We run selection programs for growth-loving businesses, to gather the best high-performance team out there. Last week, we hit the end stage for a crucial function at one of our corporates with only two top candidates left. Both ran smiling through the same selection process, but came out surprisingly different.

That's where we advised our customer to create two new functions in his team to give these distinctive talents a place. Double the investment, but also double the opportunities they would bring. The CEO took it in for a few days, and said yes.

Yet another difference arose: while one candidate already nodded YES (oh yeah, including the enthusiastic noises) in taking the job WITHOUT even knowing the financial rewards, the other candidate rejected the salary proposition at first sight.

The CEO, who ofcourse was included in the process, threw up his hands in complete horror.

"We cannot lose this perfect candidate!"

While we were not planning to lose the candidate, we did not move the salary proposal. Not a dime. Why? Because the initial first move may never be because of money.
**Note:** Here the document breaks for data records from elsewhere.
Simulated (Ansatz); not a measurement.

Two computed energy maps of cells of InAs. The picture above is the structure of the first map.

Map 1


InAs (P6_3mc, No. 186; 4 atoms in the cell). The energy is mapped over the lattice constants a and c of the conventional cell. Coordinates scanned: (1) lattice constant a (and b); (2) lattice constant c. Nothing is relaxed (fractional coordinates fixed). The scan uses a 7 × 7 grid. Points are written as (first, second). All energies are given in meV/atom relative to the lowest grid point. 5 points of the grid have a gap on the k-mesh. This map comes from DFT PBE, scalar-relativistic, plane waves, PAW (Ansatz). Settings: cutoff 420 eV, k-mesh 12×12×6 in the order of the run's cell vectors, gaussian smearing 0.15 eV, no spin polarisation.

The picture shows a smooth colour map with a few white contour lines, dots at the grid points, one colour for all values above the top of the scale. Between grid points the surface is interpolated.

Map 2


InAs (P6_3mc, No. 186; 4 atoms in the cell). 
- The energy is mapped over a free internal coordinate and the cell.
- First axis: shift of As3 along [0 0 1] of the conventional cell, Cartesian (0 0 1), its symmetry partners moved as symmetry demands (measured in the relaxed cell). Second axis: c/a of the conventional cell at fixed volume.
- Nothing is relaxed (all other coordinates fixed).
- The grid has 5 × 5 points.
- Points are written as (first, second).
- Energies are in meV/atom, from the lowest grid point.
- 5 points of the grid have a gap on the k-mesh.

The financial proposal was neat, according to current salary standards. The candidate ranked high, and ofcourse you can invest in this as an employer. But is money the motivation? Then you'll never find the full intrinsic motivation in your team member from day one.

Employee rewards systems - it's all about the money

While we all have our basic needs to be fulfilled properly, intrinsic motivation goes deeper and stretches longer. Employee rewards are all about this.

Scientific research is divided and suggests a combination of both extrinsic and intrinsic rewards. Our experience in the field tends to lean to the following succesfull receipt of employee happiness:

Put on those speed goggles

First of all, there's a simple question: do you want to work with this individual? If the answer is (still) yes, prepare to think like him or her. Only when you see one's world, you can understand and respond properly to its needs.

Work - life balance

Not only in terms of meditation, there's a work-life balance. There's also a work-life balance in rewards. Make a cross comparison of two questions:

  1. What salary does one need to maintain current life standards?

  2. What salary does one regularly earn in this function and niche?

Now you have a decent salary to start with. When one is living like a King, and your regular salary scale is not up for it, ask yourself again: do I really want to work with this individual?

If so, you or the candidate has to move away from current reward expectations. No problem at all, as long as it is discussed upfront. By opening up this topic, the other party knows what (extra) investment you are willing to make. This tells how eager you hopefully both are to fully focus on a positive collaboration.

The rejecting candidate

It is exactly what we did with the second candidate - who turned down the first salary proposal. We explained completely honest the situation of investing in two customized functions instead of one because of the potential opportunities within the company for both candidates.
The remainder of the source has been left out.